Application Virtualization
May 29, 2008
I promised to do some research into Application Virtualization and how it relates to network virtualization, so here goes.
The idea behind application virtualization is that applications are not installed into user computers, but rather streamed to them on demand. Some motivations why you might want to do something like this are:
- The OS image is not modified by installing the application so the images for all users remain the same regardless of what apps they use, making it easier to maintain the images. This reduces the cost of maintaining the desktops of large numbers of users.
- The environment isolates the OS from the app, and vice versa. This might help an application run in an environment where it otherwise would not run (e.g., an applicate requiring superuser privileges to run without) or it might protect the OS or other apps from a poorly written app.
Some of the application virtualizations approaches are from
- Microsoft. The SoftGrid Application Virtualization. Streams apps to a Vista based desktop environment. Acquired from Softtricity.com in ‘06
- Citrix. Client-side Application Virtualization. Stream apps to Citrix Presentation Server (renamed to XenApp after they acquired Xen, but nothing to do with Xen other than marketing). Here is an interesting blog entry from a colleague.
A completely different approach with some of the same benefits is Google apps. Google apps run in your browser as light weight javascript based applications. Looks like the most light weight approach for the user, but of course, you have to (or rather google has to) rewrite every app.
I think there is a positive interaction between App Virtualization and Desktop Virtualization. App virtualization allows you to deploy exactly the same image to all the VMs. If the Desktop Virtualization system is able to take advantage of that (and as far as I can tell, some of them do) then this means that you can deploy a very large number of virtual desktops with very low additional memory per new desktop. Then you stream the applications to whomever needs it, and those additional bits end up also being shared by the users that use the same apps.

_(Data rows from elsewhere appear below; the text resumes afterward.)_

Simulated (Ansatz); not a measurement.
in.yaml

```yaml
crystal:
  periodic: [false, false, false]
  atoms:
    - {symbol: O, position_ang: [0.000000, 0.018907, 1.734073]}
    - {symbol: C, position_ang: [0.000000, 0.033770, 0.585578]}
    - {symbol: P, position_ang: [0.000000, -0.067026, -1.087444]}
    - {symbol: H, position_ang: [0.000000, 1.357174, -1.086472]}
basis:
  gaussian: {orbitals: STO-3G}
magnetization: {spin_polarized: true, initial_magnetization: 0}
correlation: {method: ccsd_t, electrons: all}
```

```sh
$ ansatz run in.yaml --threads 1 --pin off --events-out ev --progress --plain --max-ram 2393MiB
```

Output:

The implications on Network Virtualization are similar. On the one hand, you have to stream the application across the network to where it is running (the final desktop in the case of MS or the server running the virtual desktops in the case of Citrix) so that would increase the network traffic. On the other hand, the Desktop Virtualization in the Citrix system might deduplicate these bits, bringing the traffic down again. However, you have to get from the DV system to the final desktop to actually display the stuff (and carry mouse clicks back), so that’s network traffic again. So in both cases network traffic will definitely go up. The network design would at least have to take that into account for sizing purposes. Also, you have to configure the network to allow traffic from the terminal to the DV system and from the DV system to the app server (if they are not on the same machine).